One fine summer evening in 1967, in the Parisian suburb of Vaucresson (where my parents lived), I decided to conduct a photographic study of cornering attitudes of the typical cars of the day. Italian cars, as shown by this Fiat 124 coupe above, exhibited controlled lean but an otherwise supple suspension.
Although not typical of the average British sedan (saloon), Minis, especially if they had any Paddy Hopkirk mods, cornered even flattter.
Now that we get Gallic, we begin to see a bit more lean, as in this Peugeot 204.
This is my sister cranking the family DS19 through this right-hander. OK, so she didn’t exactly clip the apex.
Now we are getting into some serious leanage. A Citroen 2CV commercial. Nice tight line.
OK, maybe not much more lean than the Fourgonnette, but really working at it. The classic 2CV cornering attitude. Those Michelin Xs weren’t even screaming.
And then there’s the Reliant Robin…
This is my new favoritist LMFASO video. Made my day.
Untill the tyres howl French cars arent even gettin near their stride I can catch alledged great handling BMWs and such thru fast corners without even activating the passive rear wheel steering in my Xsara.
Ah, noting like seeing the bottom half of the drivers window fly out in a 2cv. And the joy of seeing my step daughter get ‘sea sick’ in the Cx. Who can ever foget the pleasure of an R5 tipping at a 40 degree angle. Falling but never feld.
Very cool! Seeing is believing. Anyway, how about modern French cars? Do they handle any differently from cars from other countries? Or have they lost their unique attributes and become bland and not that different from cars from any other countries? They already does in terms of styling…
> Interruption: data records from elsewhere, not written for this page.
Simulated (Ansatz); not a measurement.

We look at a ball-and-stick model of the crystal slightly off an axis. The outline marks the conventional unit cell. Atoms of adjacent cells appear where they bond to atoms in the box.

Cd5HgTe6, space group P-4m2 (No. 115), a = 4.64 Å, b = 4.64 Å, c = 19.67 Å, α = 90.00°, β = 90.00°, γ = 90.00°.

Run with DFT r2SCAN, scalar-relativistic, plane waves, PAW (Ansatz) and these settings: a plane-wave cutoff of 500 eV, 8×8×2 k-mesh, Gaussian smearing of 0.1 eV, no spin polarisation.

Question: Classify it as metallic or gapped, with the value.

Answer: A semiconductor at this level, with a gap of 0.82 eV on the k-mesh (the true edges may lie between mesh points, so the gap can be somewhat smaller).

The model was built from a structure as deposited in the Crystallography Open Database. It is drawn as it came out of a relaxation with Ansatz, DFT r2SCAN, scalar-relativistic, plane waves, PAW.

your photographic archive is incredible!
I have just scratched the surface.
R5! R5! R5!
I remember riding in a coworker’s Le Car years ago, and it was like being on a waterbed perched atop a bowling ball… and he took every corner with “wild abandon,” too.
As we once said, “redlined every gear and cornered on the door handles”. That’s why god created morons.
How do you know it was redlined? They didn’t come with a tach (well, mine didn’t anyway). You just rev it until it stops pulling, and then upshift. God I miss that car.
These photos are brilliant Kevin! A laboratory of cornering.
great stuff, keep it coming.
What a GREAT submission!! It’s beams at you like some long-lost missive or transmission that might have left earth in the ’70’s, circled the galaxy and found its way back to earth for us to marvel at today! I LOVE IT! No images could better depict the various European national characters more humorously than these images do. The best part is that the humor’s direction is not AT but goes WITH, providing the crucial perspective that too few people today bother to create, preferring instead to take the lazy lower path of snarky, cheap shots. Not so here and I applaud you.
In the 1970’s, back when French cars could actually be purchased in the US, I recall Road & Track and Car and Driver used to term the way French cars heaved dramatically into curves the “Gallic Lean”, playing on the more commonly known phrase denoting what Anglo Saxons considered a unique French body language stance for not giving a shit, the “Gallic Shrug”. Whatever one calls it, anyone who’s ever driven a French car knows well that sharp angles in turns in a French car need not mean imminent danger. It’s just a fun part of the ride and the long travel of the suspension the key element to what makes a car FRENCH and we Americans are diminished by not being able have such cars from which to choose.